I recently wrecked the ibm-xt I had used to write everything since 1987. Writers once clung to talismanic Underwoods. I was no less bonded to my primitive pc, the first with a hard drive, because it perfected the typewriter, making composition and revision incredibly easy. My productivity doubled; my writing improved apace.

The xt worked more slowly than the innumerable new-and-improved models that supplanted it. But none really surpassed it on the level of sheer practicality. The xt required simple software (WordPerfect 2.0) with none of the superfluous and confounding options—an infinity of useless choices— that were to come with (opaque) Windows, and it met every reasonable need.

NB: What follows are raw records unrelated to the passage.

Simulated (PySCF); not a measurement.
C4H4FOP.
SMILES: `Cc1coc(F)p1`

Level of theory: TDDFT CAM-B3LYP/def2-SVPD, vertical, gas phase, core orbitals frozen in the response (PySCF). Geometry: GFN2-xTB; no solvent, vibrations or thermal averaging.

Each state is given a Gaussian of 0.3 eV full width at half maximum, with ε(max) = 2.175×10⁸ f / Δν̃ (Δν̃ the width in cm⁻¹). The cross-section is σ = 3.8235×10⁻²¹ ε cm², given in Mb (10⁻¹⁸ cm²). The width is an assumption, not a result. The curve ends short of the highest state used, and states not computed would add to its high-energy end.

Of course, my machine was merely a harbinger of what would close the book on the Gutenberg age. The Electronic Revolution, indeed, may qualify as one of Michel Foucault's epistemic shifts—at least for anyone grieving the death of literature, which Alvin Kernan elegantly eulogized during the nineties, and, what's worse, for anyone reassessing the value of a career devoted to the increasingly obsolescent practice of reading and writing about books once deemed worth the effort.

At the turbulent turn of the twentieth century, innovative technology also wrought convulsive changes, though less extreme than ours, perhaps. Our forebears' bewilderment still resonates in their work. Edith Wharton's The Age of Innocence (1920), for example, provides salutary consolation as well as survival tactics for the culturally beleaguered both then and now.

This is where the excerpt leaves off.